The Irish Times view on the Kevin Lunney case: the investigation must continue

The sentences should reinforce the call to action: that if people have information that might help the investigation they have a duty to share it

Kevin Lunney was abducted from outside his home and taken to a container where his leg was broken with a baseball bat and the letters “QIH” scored into his chest with a Stanley knife. Photograph: BBC Spotlight
Kevin Lunney was abducted from outside his home and taken to a container where his leg was broken with a baseball bat and the letters “QIH” scored into his chest with a Stanley knife. Photograph: BBC Spotlight

The message sent by the long prison sentences handed down by the Special Criminal Court to three of the men behind the kidnapping and brutal assault of businessman Kevin Lunney should be heard loudest in the Border region where this horrific attack took place. The jail terms of 18, 25 and 30 years are a clear signal that the State's criminal justice system will not tolerate such savagery. Local people in the Cavan-Fermanagh area should not tolerate it either, knowing that the mysterious paymaster who financed and benefited from the attack remains at large, even if the muscle who carried it out have been convicted.

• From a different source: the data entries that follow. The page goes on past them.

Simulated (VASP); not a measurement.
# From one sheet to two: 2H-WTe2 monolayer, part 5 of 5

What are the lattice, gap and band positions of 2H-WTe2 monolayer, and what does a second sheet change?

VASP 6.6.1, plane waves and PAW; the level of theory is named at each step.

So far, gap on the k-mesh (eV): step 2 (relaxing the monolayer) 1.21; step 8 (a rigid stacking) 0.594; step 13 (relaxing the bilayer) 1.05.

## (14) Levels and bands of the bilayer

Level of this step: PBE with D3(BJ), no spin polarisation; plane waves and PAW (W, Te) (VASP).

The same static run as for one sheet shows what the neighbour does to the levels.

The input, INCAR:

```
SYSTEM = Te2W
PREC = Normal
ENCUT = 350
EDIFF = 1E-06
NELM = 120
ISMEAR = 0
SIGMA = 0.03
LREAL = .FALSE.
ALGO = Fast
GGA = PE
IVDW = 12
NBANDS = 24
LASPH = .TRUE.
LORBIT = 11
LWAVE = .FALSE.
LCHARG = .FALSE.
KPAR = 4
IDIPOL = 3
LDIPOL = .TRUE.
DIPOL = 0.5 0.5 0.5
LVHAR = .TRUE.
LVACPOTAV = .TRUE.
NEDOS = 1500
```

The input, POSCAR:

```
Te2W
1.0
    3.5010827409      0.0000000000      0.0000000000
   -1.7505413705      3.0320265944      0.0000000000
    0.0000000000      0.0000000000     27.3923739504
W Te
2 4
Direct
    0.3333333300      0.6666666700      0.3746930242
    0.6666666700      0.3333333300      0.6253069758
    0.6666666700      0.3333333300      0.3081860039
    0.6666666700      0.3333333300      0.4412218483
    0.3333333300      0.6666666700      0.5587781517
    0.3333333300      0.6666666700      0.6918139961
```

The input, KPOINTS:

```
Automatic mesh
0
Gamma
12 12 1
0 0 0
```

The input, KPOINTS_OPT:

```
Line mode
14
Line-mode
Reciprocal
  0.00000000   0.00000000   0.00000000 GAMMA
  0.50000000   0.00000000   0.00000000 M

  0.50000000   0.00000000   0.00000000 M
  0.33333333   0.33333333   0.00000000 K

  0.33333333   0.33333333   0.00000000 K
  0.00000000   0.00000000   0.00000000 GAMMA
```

Fr Oliver O'Reilly, parish priest of Ballyconnell, courageously used his pulpit in the weeks after the attack on Kevin Lunney in the autumn of 2019 to condemn the "Mafia-style group with its own 'Godfather'" behind the attack. The Special Criminal Court used its platform to echo the sentiments. Mr Justice Tony Hunt said that headline life sentences should be reserved for the paymaster behind the attack if convicted. In his homily in September 2019, Fr O'Reilly said that "no one should be untouchable before the law". The judges confirmed that with these punitive sentences.

The details of this violent crime should chill any community. Lunney was abducted from outside his home and taken to a container where his leg was broken with a baseball bat and the letters “QIH” scored into his chest with a Stanley knife.

The violence came after years of sustained and escalating acts of vandalism, threats and sabotage against Quinn Industrial Holdings, run by Lunney and his colleagues. While employees of QIH, since named Mannok, came out in force in a public show of support for Lunney in the wake of the attack, a climate of anger remains within the local community.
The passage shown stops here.